On 04/24/2012 12:16 AM, Avi Kivity wrote:
> Using RCU for lockless shadow walking can increase the amount of memory
> in use by the system, since RCU grace periods are unpredictable. We also
> have an unconditional write to a shared variable (reader_counter), which
> isn't good for scaling.
>
> Replace that with a scheme similar to x86's get_user_pages_fast(): disable
> interrupts during lockless shadow walk to force the freer
> (kvm_mmu_commit_zap_page()) to wait for the TLB flush IPI to find the
> processor with interrupts enabled.
>
> We also add a new vcpu->mode, READING_SHADOW_PAGE_TABLES, to prevent
> kvm_flush_remote_tlbs() from avoiding the IPI.
>
> Signed-off-by: Avi Kivity <[email protected]>
> ---
>
> Turned out to be simpler than expected. However, I think there's a problem
> with make_all_cpus_request() possible reading an incorrect vcpu->cpu.
It seems possible.
Can we fix it by reading vcpu->cpu when the vcpu is in GUEST_MODE or
EXITING_GUEST_MODE (IIRC, in these modes, interrupt is disabled)?
Like:
if (kvm_vcpu_exiting_guest_mode(vcpu) != OUTSIDE_GUEST_MODE)
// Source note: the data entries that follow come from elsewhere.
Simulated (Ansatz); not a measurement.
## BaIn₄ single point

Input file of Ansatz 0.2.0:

cpumask_set_cpu(vcpu->cpu, cpus);
>
> arch/x86/include/asm/kvm_host.h | 4 ---
> arch/x86/kvm/mmu.c | 61
> +++++++++++----------------------------
> include/linux/kvm_host.h | 3 +-
> 3 files changed, 19 insertions(+), 49 deletions(-)
>
> diff --git a/arch/x86/include/asm/kvm_host.h b/arch/x86/include/asm/kvm_host.h
> index f624ca7..67e66e6 100644
> --- a/arch/x86/include/asm/kvm_host.h
> +++ b/arch/x86/include/asm/kvm_host.h
> @@ -237,8 +237,6 @@ struct kvm_mmu_page {
> #endif
>
> int write_flooding_count;
> -
> - struct rcu_head rcu;
> };
>
> struct kvm_pio_request {
> @@ -536,8 +534,6 @@ struct kvm_arch {
> u64 hv_guest_os_id;
> u64 hv_hypercall;
>
> - atomic_t reader_counter;
> -
> #ifdef CONFIG_KVM_MMU_AUDIT
> int audit_point;
> #endif
> diff --git a/arch/x86/kvm/mmu.c b/arch/x86/kvm/mmu.c
> index 07424cf..903af5e 100644
> --- a/arch/x86/kvm/mmu.c
> +++ b/arch/x86/kvm/mmu.c
> @@ -551,19 +551,23 @@ static u64 mmu_spte_get_lockless(u64 *sptep)
>
> static void walk_shadow_page_lockless_begin(struct kvm_vcpu *vcpu)
> {
> - rcu_read_lock();
> - atomic_inc(&vcpu->kvm->arch.reader_counter);
> -
> - /* Increase the counter before walking shadow page table */
> - smp_mb__after_atomic_inc();
> + /*
> + * Prevent page table teardown by making any free-er wait during
> + * kvm_flush_remote_tlbs() IPI to all active vcpus.
> + */
> + local_irq_disable();
> + vcpu->mode = READING_SHADOW_PAGE_TABLES;
> + /*
> + * wmb: advertise vcpu->mode change
> + * rmb: make sure we see updated sptes
> + */
> + smp_mb();
> }
>
> static void walk_shadow_page_lockless_end(struct kvm_vcpu *vcpu)
> {
> - /* Decrease the counter after walking shadow page table finished */
> - smp_mb__before_atomic_dec();
> - atomic_dec(&vcpu->kvm->arch.reader_counter);
> - rcu_read_unlock();
We need a mb here to avoid that setting vcpu->mode is reordered to the head
of reading/writing spte? (it is safe on x86, but we need a comment at least?)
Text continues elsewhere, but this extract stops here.